During this week’s Value: After Hours podcast Taylor, Brewster, and Carlisle discuss the return of value investing. Here’s an excerpt from the discussion:
Tobias Carlisle: That actually we got to come back to this in a moment, but you go on with your tangent.
Bill Brewster: No, I was just going to say, it’s interesting because I’ve been going through your other podcasts, right? And to have this conversation on the back of listening to Marcelo P. Lima and then the guys that ensemble, where it seems the modern day value investing, has just deviated so much, right? I’m listening to Sean and Todd talk about, the persistence of ROIC, and how at the firm level it’s persistent, right? Even though in a market level it’s mean reverting. And there’s a, where are the bus ticket collectors in the bag holders? They’re sort of a shutting up shop, right?
Tobias Carlisle: It’s been very tough, it’s one of those markets that has, if you’re … What historically happens when you divide the world and divide the investment universe into deciles based on some value metric, the cheaper ones tend to out perform the next cheap, and so on. Until the most expensive ones don’t work, or they generate a return that’s lower than the market.
That’s not been true for the last five or 10 years, that more expensive ones have worked. So I can understand what a lot of investors, particularly value investors have evolved because that’s, you find that the things that work, are the more expensive things that compound and the things that don’t work, or the cheap things that they don’t go up.
Tobias Carlisle: So there was a Chris Meredith, who’s one of the quants at O’Shaughnessy, he had this little metric, or this little table yesterday that he shared that, he was just looking at the late 1990s versus today. And he said, “Basically just looking at the movement in the multiple of the value portfolio versus the multiple of the growth portfolio. And so, in the late 1990s, the multiple for value contracted multiple for grammar expanded, that’s a typical.” And so, it led to this out performance for glamor over value of 15% or 19%, something like that.
Jake Taylor: What was the multiple on? Was it book, earnings?

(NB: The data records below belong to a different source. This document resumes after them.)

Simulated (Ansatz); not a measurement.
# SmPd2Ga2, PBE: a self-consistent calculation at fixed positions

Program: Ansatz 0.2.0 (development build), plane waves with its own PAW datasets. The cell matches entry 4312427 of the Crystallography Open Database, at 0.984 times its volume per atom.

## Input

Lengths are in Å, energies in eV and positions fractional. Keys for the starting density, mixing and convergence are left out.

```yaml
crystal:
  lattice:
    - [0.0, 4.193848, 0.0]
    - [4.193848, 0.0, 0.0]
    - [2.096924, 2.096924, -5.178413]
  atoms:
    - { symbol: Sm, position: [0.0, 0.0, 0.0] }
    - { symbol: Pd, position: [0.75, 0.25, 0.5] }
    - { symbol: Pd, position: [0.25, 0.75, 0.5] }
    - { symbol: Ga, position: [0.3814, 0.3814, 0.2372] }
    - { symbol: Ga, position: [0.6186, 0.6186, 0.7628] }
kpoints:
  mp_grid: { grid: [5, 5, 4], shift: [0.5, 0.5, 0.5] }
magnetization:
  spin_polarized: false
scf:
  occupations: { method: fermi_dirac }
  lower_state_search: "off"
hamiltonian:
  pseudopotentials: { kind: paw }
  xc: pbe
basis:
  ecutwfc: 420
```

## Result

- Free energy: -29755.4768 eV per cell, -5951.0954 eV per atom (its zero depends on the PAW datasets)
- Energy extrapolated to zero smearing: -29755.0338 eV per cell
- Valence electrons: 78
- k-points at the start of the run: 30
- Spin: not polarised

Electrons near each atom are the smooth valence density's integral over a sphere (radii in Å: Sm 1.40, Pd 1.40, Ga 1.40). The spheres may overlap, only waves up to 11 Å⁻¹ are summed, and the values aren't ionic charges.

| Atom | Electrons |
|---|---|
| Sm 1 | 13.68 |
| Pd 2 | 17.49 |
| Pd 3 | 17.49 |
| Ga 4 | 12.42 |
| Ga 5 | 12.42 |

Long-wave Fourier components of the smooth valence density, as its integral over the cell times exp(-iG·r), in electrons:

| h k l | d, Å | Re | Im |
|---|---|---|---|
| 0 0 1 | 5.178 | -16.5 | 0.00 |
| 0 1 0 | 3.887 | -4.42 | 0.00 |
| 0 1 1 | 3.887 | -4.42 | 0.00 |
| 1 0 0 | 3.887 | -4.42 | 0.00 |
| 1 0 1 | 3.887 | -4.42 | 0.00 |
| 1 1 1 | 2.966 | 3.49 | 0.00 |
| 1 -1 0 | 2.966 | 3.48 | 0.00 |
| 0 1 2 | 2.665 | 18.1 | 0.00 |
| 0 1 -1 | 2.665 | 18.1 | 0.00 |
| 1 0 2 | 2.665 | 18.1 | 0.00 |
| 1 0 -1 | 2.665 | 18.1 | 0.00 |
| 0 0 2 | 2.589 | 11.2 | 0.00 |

Tobias Carlisle: Earnings?
Jake Taylor: Okay.
Tobias Carlisle: Yeah, sorry. So that, and that built on some previous work that they had put together, where they said that, the way that growth companies do, their earnings do go up, but the multiple compressors with value, the earnings go down, but the multiple expanse. And so, when that reverses, that’s when you get something like this in the market, where growth outperforms so materially. So I think it’s a totally rational evolution, for guys to evolve away from this style of deep value investment. But I do think it’s cyclical.
Bill Brewster: Well, and I guess what they would probably say is, especially the ensemble guys, because you guys got talking to, I think Sean had mentioned, over a five year period earnings growth is what actually drives returns. As you expand your horizon, the persistence in the actual underlying business drives most of your return, which I think … I don’t know a lot of us value people are really focused on the entry multiple, and it’s, got me thinking whether or not I worry too much about that. But then I talk to myself and I say, “How good are you at really predicting a business 20 years away?” And that’s where my hangup then comes. Right? So-
Tobias Carlisle: It’s funny, 10 years ago, I did not hear a lot of people saying, “Gee, I wish I’d paid up for that business.”
Bill Brewster: Yeah.
Tobias Carlisle: I missed it. I should have just pulled the trigger, is it 30 times earnings? Now it’s 60 times earnings. I should have pulled it when I was at 30. It was the other way around, everybody was like, “Damn, I wish I hadn’t been so impatient, I should have just waited until I got my price.” It’s just the turn of the market. I think it’s cyclical, I’m probably one of the very small handful of people that actually think that, and I probably look like an idiot until it gets proven otherwise. But I’m prepared to do that.
Jake Taylor: I think I might … My big concern is that, technological change has happening faster than probably any time in history, and the risk obsolescence of many of these businesses, the returns on capital can disappear overnight even, for some of these potentially. I don’t know which ones and I don’t think anyone does, that’s kind of the point.
You’re making this bet implicitly that, the returns are going to stay high for some of these companies. And frankly, some of them, if you kind of use like a Lindy effect view, where like some of them have only been around a little while, to assume that they’re going to be around for another 50 years, when they’ve only been around 10 to start out with, I think is a little bit dangerous. And I don’t really hear anyone talking about that very much, except maybe the three of us.
Tobias Carlisle: I kinda liked that. I actually thought you were going to be talking about value stocks then. I thought you’re going to say those are the ones that risk of obsolescence. That was an unexpected twist there.